I don't mean for the tone of this submission to be confrontational — I'm a big fan of the HN community and consume much of my news here — but I was recently troubled to learn that HN doesn't let users delete some of their content (most notably, user accounts).
Granted, this isn't a new issue. I see that, according to The Unofficial HN Blog, the solution is to keep your profile anonymous.
Still, HN's treatment of personal data is somewhat surprising, considering that this community is so progressive when it comes to discussing privacy issues. In fact, some of the privacy-related HN posts about Facebook inspired me to delete my personal data from that site.
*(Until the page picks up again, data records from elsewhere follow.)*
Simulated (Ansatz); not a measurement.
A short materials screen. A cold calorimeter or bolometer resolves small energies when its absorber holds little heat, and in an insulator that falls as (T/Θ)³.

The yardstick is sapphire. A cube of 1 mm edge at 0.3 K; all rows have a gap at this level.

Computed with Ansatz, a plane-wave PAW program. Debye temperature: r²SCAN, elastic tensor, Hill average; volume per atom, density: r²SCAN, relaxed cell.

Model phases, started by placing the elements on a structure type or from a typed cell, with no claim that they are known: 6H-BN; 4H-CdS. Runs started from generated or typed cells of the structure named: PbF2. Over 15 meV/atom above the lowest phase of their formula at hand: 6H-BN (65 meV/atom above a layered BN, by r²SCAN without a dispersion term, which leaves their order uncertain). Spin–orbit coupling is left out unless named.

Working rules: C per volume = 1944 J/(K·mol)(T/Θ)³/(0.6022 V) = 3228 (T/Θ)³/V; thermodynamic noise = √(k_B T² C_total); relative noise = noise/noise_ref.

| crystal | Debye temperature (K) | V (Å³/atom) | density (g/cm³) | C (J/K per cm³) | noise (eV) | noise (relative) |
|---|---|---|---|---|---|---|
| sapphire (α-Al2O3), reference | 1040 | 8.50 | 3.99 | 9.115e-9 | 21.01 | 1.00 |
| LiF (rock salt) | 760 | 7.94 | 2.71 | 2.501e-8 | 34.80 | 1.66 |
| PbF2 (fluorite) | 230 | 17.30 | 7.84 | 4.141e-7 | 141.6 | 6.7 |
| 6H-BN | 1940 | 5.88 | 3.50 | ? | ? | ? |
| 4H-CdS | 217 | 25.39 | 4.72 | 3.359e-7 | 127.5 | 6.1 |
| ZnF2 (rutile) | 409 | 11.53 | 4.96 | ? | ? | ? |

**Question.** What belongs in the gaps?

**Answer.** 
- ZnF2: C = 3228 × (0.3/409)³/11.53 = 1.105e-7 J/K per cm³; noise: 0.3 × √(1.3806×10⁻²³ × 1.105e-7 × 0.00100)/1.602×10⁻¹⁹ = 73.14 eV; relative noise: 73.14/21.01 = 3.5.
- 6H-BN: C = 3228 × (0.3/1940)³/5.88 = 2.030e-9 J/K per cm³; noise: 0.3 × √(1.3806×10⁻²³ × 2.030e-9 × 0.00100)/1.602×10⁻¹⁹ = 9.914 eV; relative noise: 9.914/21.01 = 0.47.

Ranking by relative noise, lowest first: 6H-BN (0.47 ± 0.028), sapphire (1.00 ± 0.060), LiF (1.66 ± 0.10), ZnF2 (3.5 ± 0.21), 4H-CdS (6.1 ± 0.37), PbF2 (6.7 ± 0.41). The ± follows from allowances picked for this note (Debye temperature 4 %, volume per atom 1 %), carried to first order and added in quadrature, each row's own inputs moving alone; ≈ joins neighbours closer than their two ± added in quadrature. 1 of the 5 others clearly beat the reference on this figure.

Why does Facebook seem to be more accommodating than HN when it comes to giving me the freedom to access my own data?
Imagine one of those collaborative drawing programs in which multiple users can make marks and the resulting drawing is the sum of all their marks. Should one of the users be able to come back later and claim that he wanted all the marks he'd made deleted, on the grounds that they were "his content?" I'd argue that someone doing that would be violating an implicit social contract with the other users.
Similarly, if someone wanted all their HN comments deleted, they'd ruin other people's comments by making them incomprehensible. And how far would deletion be expected to go? If user y quotes part of a comment by user x, is that also supposed to be deleted if x wants his comments deleted? It should be if it's "his personal data," right?
We do delete individual comments and submissions when people do something they worry will get them in trouble. That combined with the fact that accounts are anonymous and that users can wipe their profiles seems to me to strike the right balance.